Chinese Major Investor In UK Bank Demands Break-up After $83Bn Stock Plunge

HSBC, Europe's second largest bank behind BNP Paribas, offers correspondent banking services to more than 90 percent of Nigerian banks and others in Africa
2 years ago
2 mins read

China’s Ping An Insurance  Group Co.,  the biggest investor in one of UK’s biggest banks HSBC, has called for the UK bank’s  break-up after its stocks plunged by $83 billion.

Analysts cite ‘China risk’ and money laundering report as factors  causing the plunge which many  described as almost irreversible unless drastic measures are  taken to address global diplomacy concerns. HSBC’s loyalists had lost faith following its poor market showing and failure to pay dividend to shareholders in recent years, among other UK banks.

Former vice chair of Hong Kong’s exchange, Cho Chen Po-sum, who has held HSBC shares for more than 40 years reportedly said her investment in HSBC was ‘a mistake,’ after the stock’s 25-year low slump.

Prime Business Africa’s checks on international banking affiliations on Saturday confirmed that more than 90 percent of Nigerian banks and colleague banks  in Africa use HSBC as correspondent banks on matters of international trade, raising a more serious global concern on a worsening crisis for HSBC.

Money manager Simon Yuen, in a Bloomberg report on UK banks, said the stocks ‘may have further to go,’ after he lobbied unsuccessfully for HSBC to reinstate  dividend payout.

Ping An Insurance Group Co. as biggest shareholder had refused to express confidence in the bank, instead expressing regrets that its shareholding ‘‘is a long-term financial investment.’’

HSBC, a British multinational investment bank, is Europe’s second largest bank behind BNP Paribas, with a total equity of $206.777 billion and assets of $2.958 trillion as of December 2021.

Saturday’s call for break-up of the company in the interest of safeguarding and reviving its investments is also seen to reflect the current mood in China-UK business relations in the face of the ongoing Russia-Ukraine conflict in which Russia-friendly China is seen to have remained opposed to the North Atlantic Treaty Organization (NATO) and UK in virtually all diplomatic issues.

Prime Business Africa had reported that China’s ministry of foreign affairs had accused NATO of messing up Europe and stirring up conflicts in the Asia-Pacific region, following a Wednesday’s speech at the Mansion House in London where Liz Truss, Secretary of State for Foreign, Commonwealth and Development Affairs of the United Kingdom reportedly delivered a direct warning to China to play by the rules.

“Countries must play by the rules. And that includes China,” she said.

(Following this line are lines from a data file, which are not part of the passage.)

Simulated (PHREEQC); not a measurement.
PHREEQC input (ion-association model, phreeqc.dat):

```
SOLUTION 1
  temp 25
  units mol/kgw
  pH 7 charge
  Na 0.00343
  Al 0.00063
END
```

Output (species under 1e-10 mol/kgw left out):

But Wang Wenbin, a spokesman for China’s ministry of foreign affairs, reacted the following day dismissing Truss’s comments. He accused NATO of demanding other countries to abide by basic norms while it has “wantonly waged wars and dropped bombs in sovereign states, killing and displacing innocent civilians.”

“NATO, a military organisation in the North Atlantic, has in recent years come to the Asia-Pacific region to throw its weight around and stir up conflicts,” Wang said.

“NATO has messed up Europe. Is it now trying to mess up the Asia-Pacific and even the world?”

The recent events in HSBC, a leading player among UK banks, is seen as a reverberation of  global events as they affect China’s position in the ongoing Russia-Ukraine war.